Environmental Working Group proposes changes in farm program
Most of the major players in the farm bill debate this time assume that revenue insurance will be a major component of the final package. Thus a number of the specific proposals by various commodity organizations offer a wrap-around program that covers shallow losses, leaving it to revenue insurance to serve as a kind of disaster program that covers deep losses.
And in recent go-rounds, Congress has preferred to have an insurance program that can serve as a permanent disaster relief program so that they do not have to garner sufficient votes to pass an emergency disaster relief program in response to a widespread production shortfall. Likewise many farmers and bankers prefer an insurance program over emergency disaster payments because payments are predictable and are paid even in situations where the extent of damage would not be widespread enough to grab the attention of Congress.

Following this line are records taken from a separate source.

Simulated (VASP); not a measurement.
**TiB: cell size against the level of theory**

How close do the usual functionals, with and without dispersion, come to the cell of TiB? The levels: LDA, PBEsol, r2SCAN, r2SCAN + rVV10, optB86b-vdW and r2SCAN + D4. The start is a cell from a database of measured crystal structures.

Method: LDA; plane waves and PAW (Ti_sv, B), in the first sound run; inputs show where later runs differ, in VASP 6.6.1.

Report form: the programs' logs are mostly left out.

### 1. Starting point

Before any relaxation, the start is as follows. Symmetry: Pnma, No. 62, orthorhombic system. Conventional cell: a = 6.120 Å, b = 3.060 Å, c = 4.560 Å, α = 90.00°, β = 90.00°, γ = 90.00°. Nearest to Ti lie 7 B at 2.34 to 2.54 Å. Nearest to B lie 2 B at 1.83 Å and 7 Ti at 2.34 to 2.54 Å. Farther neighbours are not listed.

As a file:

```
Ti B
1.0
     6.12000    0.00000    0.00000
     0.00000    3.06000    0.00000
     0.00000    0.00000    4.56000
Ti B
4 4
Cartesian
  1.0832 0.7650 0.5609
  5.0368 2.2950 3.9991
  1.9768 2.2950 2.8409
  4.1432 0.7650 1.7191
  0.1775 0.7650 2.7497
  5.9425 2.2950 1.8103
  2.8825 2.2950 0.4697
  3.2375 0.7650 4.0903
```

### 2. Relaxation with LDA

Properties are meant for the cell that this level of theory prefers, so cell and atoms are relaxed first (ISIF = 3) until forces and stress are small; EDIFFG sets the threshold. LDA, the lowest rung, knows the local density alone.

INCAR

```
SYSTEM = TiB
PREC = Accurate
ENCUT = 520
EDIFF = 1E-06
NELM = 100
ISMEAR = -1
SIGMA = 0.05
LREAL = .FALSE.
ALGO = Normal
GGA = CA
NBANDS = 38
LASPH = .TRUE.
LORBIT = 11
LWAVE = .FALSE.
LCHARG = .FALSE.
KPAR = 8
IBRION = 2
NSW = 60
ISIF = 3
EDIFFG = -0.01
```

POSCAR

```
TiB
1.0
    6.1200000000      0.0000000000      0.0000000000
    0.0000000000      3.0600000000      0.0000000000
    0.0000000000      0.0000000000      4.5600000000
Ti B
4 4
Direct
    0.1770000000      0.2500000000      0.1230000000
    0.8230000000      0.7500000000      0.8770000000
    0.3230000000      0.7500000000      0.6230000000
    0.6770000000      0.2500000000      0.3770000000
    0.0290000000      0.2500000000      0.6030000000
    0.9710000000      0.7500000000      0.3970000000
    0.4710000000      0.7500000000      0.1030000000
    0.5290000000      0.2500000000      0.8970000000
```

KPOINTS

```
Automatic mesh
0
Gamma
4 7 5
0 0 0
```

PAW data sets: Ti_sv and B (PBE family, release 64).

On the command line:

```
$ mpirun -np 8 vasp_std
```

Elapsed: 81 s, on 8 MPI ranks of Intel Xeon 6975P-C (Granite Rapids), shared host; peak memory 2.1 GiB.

On November 3, 2011, the Environmental Working Group (EWG) released a study by Bruce Babcock, Professor of Economics, Iowa State University, titled, “The Revenue Insurance Boondoggle: A Taxpayer-Paid Windfall for Industry” just under 3 weeks before the Congressional Super Committee’s “November 23  deadline to come up with a deficit reduction proposal” which includes farm bill baseline funding. The EWG report consists of two parts, the study by Babcock and a preface by Craig Cox, EWG Senior Vice for Agriculture and Natural Resources and Nils Bruzelius, Executive Editor, EWG.
While it serves as an introduction to the study by Babcock, the analysis in the preface is not identical to what follows in the study. To allow each part to stand on its own, we will be examining the material in the preface in this column and Babcock’s work in the one that follows.
Cox and Bruzelius begin the preface asserting that “powerful farm state legislators and agricultural industry lobbyists have moved to hijack the process of rewriting the federal farm bill and enact a new, multi-billion dollar entitlement for the largest, most profitable farming operations. Their goal is to have the 12-member committee adopt their scheme, drafted entirely behind closed doors, while shutting out everyone else with a stake in the outcome—including taxpayers and advocates for healthy food, rural revitalization, children, conservation, public health and the environment.”
In addition they argue that “at the heart of this scheme is an expansion of the federal ‘revenue insurance’ program, an already heavily subsidized program that insures business income won’t fall below a ‘revenue guarantee’—something that would be the envy of any other industry—even as it enriches the insurers.” Using Babcock’s analysis, they assert that the recent cuts to the revenue insurance will make “little more than…a trivial dent in the windfall profits that insurance companies and agents reap from the program.”